Hopefully we get rain wed-thurs-friday like the forecast is calling for.
 
Looking good bueller. I am going to dump a boatload of winter rye on my sand pile tomorrow with some radish and turnips mixed in. I'll follow up with a heavy covering of medium red clover late fall.

Hopefully we get rain wed-thurs-friday like the forecast is calling for.
Did you get the winter rye already? I usually get mine from a local coop but they usually don't have it for a couple weeks yet.
 
Yeah I picked it up today down here in Southeastern WI. I have 200lbs. I am seeding twice as heavy as I normally do. I normally do one 56# bag per plot, this year double.
 
Bueller - The deer are hammering our BW too. One of our members has a cam on the BW and has 6 bucks in it eating at one time. We love BW - plant some every year.
 
Bueller - The deer are hammering our BW too. One of our members has a cam on the BW and has 6 bucks in it eating at one time. We love BW - plant some every year.

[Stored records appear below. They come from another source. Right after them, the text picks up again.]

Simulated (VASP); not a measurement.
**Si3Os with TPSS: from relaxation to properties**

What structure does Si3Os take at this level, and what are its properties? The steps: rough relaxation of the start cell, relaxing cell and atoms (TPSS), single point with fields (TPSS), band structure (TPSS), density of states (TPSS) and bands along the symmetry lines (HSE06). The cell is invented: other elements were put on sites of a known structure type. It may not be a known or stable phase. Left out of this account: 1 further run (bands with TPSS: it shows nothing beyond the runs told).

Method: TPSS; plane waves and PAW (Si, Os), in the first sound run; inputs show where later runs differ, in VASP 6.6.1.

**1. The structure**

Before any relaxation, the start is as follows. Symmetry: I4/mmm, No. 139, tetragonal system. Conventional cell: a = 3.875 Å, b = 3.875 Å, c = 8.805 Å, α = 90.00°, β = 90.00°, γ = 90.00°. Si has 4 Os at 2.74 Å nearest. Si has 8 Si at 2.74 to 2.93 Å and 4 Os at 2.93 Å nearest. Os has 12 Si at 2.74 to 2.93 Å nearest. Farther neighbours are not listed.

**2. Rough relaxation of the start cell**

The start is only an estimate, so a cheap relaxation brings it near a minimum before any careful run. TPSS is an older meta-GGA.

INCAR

Buckwheat receives way more activity than our clover does during the summer months. It's a very good fit for us as we plant it right at the time when winter rye is losing attractiveness.
 
Deer hammer our clover in the summer. One of these years I'm going to try a patch of buckwheat just for the hell of it.
Interesting. Our clover starts to get heavy usage late summer and into fall. Perfect for bow season.